Validate particle extraction
=============================

Purpose
--------

Once you have extracted (or downloaded) a subtomogram particleseries, it's a good idea to validate that the extraction worked correctly.
A quick way to confirm successful particle extraction is to generate a homogeneous 3-D reconstruction from the extracted 2-D particles, either via ``tomodrgn backproject_voxel`` or ``tomodrgn train_nn``.
Both approaches to homogeneous reconstructions benefit from access to a machine with a GPU available for computation, and sufficient RAM to hold all particles in memory.
These hardware resources are particularly important for ``tomodrgn train_nn``.

For most users, we recommend running ``tomodrgn backproject_voxel`` as it is faster than ``tomodrgn train_nn``.
However, we include examples of each for reference.


Performing homogeneous reconstruction
--------------------------------------

.. tab-set::

    .. tab-item:: tomodrgn backproject_voxel

        In this example, we backproject all particles referenced in ``imageseries.star``.
        The full list of command line arguments can be found :doc:`here <../command_usage/backproject_voxel>`.

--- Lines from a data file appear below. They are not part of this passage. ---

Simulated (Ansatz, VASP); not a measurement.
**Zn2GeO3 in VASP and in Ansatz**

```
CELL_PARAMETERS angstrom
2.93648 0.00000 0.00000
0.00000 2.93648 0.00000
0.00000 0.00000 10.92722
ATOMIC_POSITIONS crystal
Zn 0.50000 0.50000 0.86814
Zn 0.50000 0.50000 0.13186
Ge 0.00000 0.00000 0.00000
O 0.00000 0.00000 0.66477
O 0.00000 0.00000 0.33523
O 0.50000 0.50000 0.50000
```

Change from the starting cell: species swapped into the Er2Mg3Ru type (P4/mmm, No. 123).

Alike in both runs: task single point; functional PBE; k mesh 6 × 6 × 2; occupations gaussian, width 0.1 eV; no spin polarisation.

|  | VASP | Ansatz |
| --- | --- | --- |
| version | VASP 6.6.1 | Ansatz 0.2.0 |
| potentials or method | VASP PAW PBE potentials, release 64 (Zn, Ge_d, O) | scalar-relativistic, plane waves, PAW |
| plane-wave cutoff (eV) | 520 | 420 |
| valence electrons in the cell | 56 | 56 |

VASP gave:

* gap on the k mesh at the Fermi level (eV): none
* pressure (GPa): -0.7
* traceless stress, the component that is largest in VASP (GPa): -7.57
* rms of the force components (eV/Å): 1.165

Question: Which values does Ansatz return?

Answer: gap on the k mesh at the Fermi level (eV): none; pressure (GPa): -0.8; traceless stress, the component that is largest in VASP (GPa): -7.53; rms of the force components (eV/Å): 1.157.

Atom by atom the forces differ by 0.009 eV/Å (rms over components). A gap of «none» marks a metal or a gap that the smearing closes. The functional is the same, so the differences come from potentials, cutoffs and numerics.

        .. code-block:: console

            mkdir 01_backproject

        .. code-block:: python

            tomodrgn backproject_voxel \
                imageseries.star \
                --output 01_validate_backproject/backproject_weighted.mrc \
                --datadir .../path/to/particleseries/images \
                --recon-dose-weight \
                --recon-tilt-weight

        This command produces several outputs in the ``01_validate_backproject`` directory:

        * ``backproject_weighted.mrc``: this is the unfiltered backprojected reconstruction
        * ``backproject_weighted_half*.mrc``: these two maps are the unfiltered backprojected half-map reconstructions from randomly selected halves of the dataset
        * ``backproject_weighted_fsc.png``: this is the FSC between the two half-maps, calculated with an automatically generated soft mask
        * ``backproject_weighted_filt.mrc``: this is the backprojected reconstruction, lowpass filtered to the resolution at which half-maps FSC drops below 0.143

    .. tab-item:: tomodrgn train_nn

        In this example, we train a homogeneous (decoder-only) tomoDRGN network to reconstruct the particles referenced in ``particleseries.star``.
        The full list of command line arguments can be found :doc:`here <../command_usage/train_nn>`.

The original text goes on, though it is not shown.